The Labor Department Is Tearing Down a Landmark of Investor Protection

This article was written with Kurt Schacht and published by Barron's. At the time he was head of policy for CFA Institute. It was one of several articles we worked on together regarding market integrity. In addition, I negotiated a column for Mr. Schacht on nasdaq.com where we wrote a number of articles on market integrity and other capital markets issues.

Corporate governance and shareholder rights have seldom witnessed an assault on investor protection like the current federal government’s onslaught. Whether weakened rules on broker accountability, rules designed to eliminate shareholder proposals, or those taking direct aim at neutering proxy voting, the feds’ decisions are to the great detriment of Mr. and Mrs. 401(k).

The latest move is the Department of Labor’s new proposal to undo a major landmark of fiduciary duty for proxy voting. The so-called Avon Letter was written in 1988 and stemmed from a proposition raised by shareholder-rights warrior Robert Monks when he served at the DOL. The letter said that fiduciaries that oversee retirement plans regulated by the Employee Retirement Income Security Act, or Erisa, must treat proxy voting as another of the fund’s assets. They must do so with diligence and care when analyzing and voting proxies in the best interests of beneficiaries.

The Avon Letter still serves market integrity admirably. It has led to a much more consistent and accountable proxy voting process by fund managers. Because of the letter, the industry has moved away from treating proxy voting as an afterthought, having often failed to submit votes at all. Avon started the discipline for not just Erisa funds but also many public pension funds to pay attention, review the proxy issues, and submit votes that reflect the interests of investors, not just rubber-stamping management’s views. It was an important impetus for better governance and the exercise of shareholder rights.

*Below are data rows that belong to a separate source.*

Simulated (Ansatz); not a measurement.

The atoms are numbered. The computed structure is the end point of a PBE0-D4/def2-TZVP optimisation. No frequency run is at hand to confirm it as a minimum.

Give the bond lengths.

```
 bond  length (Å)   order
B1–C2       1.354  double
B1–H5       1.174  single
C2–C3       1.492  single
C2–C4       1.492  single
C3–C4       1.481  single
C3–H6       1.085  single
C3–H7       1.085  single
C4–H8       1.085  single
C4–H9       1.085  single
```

The Department of Labor has proposed a rule that would not only shelve the Avon Letter, but also limit voting to where a fiduciary “prudently determines that the matters being voted upon would have an economic impact on the plan.” The department has gone from a regime of holding that it is part of your fiduciary duty to vote proxies to a misguided directive to skip votes deemed nonpecuniary. It is no secret that the current department sees environmental, social, and corporate governance, or ESG, issues in the “skip” category. It rejects the use of plan assets “to be used to support or pursue proxy proposals for environmental, social, or public policy agendas that have no connection to increasing the value of investments used for the payment of benefits or plan administrative expenses.”

The Department of Labor also warns that if a fiduciary cannot establish a direct connection of such votes to a positive effect on financial returns for underlying beneficiaries, such fiduciary risks violating the new proposal. It is unclear exactly how the department would monitor, enforce, and penalize such violations, but the message is clear: be certain that your fiduciary eyes are on the primary objective, ensuring plan participants’ retirement income or investment returns.

A variety of shareholder rights activists, pension beneficiary groups, and corporate governance experts have criticized the new proxy voting proposal. It should be viewed in the context of another recent Department of Labor effort to limit the use of ESG investment strategies and products in Erisa-regulated funds. It appears to be part of an unpopular effort to reject climate change, investor activism, and shareholder rights wherever they can be rolled back.

This combination of Department of Labor restraints on ESG investing and proxy voting is not popular. Thousands of comment letters have objected to the roughshod approach and the last-minute rush to promulgate rules that will seriously diminish shareholder rights and the integrity of the corporate governance process. Neither the ESG nor the proxy voting proposal has the benefit of a public hearing. The public has all of 30 days to submit comment letters, an unreasonably short period of time.

How this all concludes is anyone’s guess. Nevertheless, this process is an insult to proper administrative oversight and lacks adequate time for consideration and inclusion of stakeholder views and concerns. The rush to destroy the longstanding corporate-governance benefits derived from the Avon directive is deeply misguided. For investor-rights and market-integrity enthusiasts, let’s hope the Department of Labor doesn’t get its way.

Kurt N. Schacht is the head of policy for the CFA Institute and former chair of the SEC Investor Advisory Committee.